Jealousy

Tayler

So this is gonna be an everywhere kinda post so hold on tight.

I got engaged June 25. 2017, my brother proposed to his girlfriend a few weeks later and they are getting married next year Sept 2019...and I'm super jealous, I feel like my moment got stolen, and now people are always asking when I'm getting married. Me and my fiance are not in the best finance situation , we also already have a child to support so I pushed our wedding to 2020, originally I was saying October of 2019 but then all of a sudden my brothers fiance says September 2019 and I wasn't about the closeness.

Other things that have just made me jealous is people having more babies, buying cars, buying houses and even more people I know who are younger then me or haven't been together that long getting engaged and getting married. I just want my moment, I feel like nothing good has happened in my life for a long time. I am grateful for what I have, and I love my daughter and my fiance. But I just feel stuck, like my life is at a stand still and everyone is miles ahead of me.

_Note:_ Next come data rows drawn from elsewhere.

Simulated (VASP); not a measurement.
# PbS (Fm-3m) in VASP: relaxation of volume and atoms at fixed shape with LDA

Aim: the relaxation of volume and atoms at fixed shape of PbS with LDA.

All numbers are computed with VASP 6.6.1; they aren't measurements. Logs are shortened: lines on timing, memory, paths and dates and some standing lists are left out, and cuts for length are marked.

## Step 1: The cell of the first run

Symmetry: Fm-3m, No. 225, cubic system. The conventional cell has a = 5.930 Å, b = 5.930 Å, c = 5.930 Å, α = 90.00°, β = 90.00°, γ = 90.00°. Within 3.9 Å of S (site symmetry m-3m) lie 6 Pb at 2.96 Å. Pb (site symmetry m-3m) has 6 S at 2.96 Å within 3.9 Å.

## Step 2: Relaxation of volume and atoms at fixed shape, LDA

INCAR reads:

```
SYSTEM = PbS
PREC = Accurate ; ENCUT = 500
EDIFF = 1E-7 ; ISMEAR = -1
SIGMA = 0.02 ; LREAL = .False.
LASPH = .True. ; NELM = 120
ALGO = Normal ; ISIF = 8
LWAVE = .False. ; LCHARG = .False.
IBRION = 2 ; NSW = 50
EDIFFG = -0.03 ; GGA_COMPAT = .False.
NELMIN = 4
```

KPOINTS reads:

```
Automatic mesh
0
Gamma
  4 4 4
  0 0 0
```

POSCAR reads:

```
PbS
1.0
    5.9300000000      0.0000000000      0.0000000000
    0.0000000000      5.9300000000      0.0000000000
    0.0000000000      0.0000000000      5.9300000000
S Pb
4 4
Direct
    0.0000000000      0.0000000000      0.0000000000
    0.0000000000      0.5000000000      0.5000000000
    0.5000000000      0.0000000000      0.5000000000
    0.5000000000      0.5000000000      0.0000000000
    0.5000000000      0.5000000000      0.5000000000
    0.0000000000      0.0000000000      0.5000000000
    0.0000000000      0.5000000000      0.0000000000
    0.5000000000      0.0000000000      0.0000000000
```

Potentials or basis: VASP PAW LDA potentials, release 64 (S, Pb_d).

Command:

I have been trying for a baby, but all the stress of work, and a broken car and bills are weighing down and me and I go between we should just have a baby now to we need to wait till we are stable and have our own place. But I get down and think well what if that never happens.

I just need a little hope, I need something good to happen, we always get to this point where life is good like we can make something happen and then it all comes crashing down.